The president of Germany said on Thursday that far-right attacks in the northeastern city of Rostock 30 years ago had caused shame for the country.
Politicians were also responsible for this “disgrace,” that saw rioters and right-wing extremists attack asylum seekers and immigrants, Frank-Walter Steinmeier said at a commemoration event in Rostock on the anniversary of the riots.
“What happened in Rostock is a disgrace to our country. Politicians bear a great deal of responsibility for this disgrace,” he stressed, also calling the xenophobic incidents a “disaster.”
Before those riots, a series of other far-right attacks had shaken Germany, said Steinmeier, underlining that though the violence in Rostock could have been prevented, authorities had instead abandoned the victims.
He called on the government and civil society to draw lessons from the riots, which were the “worst racist” attacks since the founding of the Federal Republic.

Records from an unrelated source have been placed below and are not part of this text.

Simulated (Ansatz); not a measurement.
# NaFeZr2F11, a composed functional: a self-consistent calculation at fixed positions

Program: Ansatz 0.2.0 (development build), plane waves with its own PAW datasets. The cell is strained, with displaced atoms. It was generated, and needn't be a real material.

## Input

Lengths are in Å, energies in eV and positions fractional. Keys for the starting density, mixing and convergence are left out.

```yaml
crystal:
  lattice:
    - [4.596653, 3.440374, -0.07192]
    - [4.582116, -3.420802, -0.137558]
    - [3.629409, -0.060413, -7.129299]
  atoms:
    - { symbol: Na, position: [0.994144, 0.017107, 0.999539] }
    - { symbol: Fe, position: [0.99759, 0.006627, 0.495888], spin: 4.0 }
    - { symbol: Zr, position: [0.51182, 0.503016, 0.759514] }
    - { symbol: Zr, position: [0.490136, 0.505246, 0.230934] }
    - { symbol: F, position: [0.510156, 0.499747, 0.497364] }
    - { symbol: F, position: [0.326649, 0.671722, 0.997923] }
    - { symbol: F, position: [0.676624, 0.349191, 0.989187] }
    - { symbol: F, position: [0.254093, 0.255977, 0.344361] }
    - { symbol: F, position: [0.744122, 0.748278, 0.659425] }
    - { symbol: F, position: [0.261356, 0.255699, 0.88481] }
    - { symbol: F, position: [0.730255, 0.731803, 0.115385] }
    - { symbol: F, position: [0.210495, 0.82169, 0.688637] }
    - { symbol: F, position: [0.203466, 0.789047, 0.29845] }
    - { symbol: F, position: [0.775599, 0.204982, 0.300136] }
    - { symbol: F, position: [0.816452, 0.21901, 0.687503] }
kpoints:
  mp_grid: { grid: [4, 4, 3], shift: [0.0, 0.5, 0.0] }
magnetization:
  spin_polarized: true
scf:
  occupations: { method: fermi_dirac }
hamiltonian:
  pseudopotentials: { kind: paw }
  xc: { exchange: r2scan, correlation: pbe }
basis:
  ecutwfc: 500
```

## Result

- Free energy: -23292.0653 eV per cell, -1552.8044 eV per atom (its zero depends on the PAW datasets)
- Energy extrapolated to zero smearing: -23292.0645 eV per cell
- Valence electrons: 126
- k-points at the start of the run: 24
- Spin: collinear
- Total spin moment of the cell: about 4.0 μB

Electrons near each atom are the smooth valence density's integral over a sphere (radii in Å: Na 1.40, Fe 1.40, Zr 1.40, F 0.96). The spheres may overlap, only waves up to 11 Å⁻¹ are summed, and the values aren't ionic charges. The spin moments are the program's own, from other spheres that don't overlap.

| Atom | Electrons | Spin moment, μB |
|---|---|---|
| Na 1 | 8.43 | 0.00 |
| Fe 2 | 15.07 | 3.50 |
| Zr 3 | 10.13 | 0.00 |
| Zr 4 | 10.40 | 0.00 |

The threat of far-right terrorism has been taken too lightly for too long, the president went on to say.
On Aug. 22-26, 1992, rioters and right-wing extremists in Lichtenhagen stormed a central reception center for asylum seekers and accommodation for Vietnamese workers, setting some of them on fire.
Authorities were unable to get the situation under countrol, while out of hundreds of attackers, only three of them were sentenced.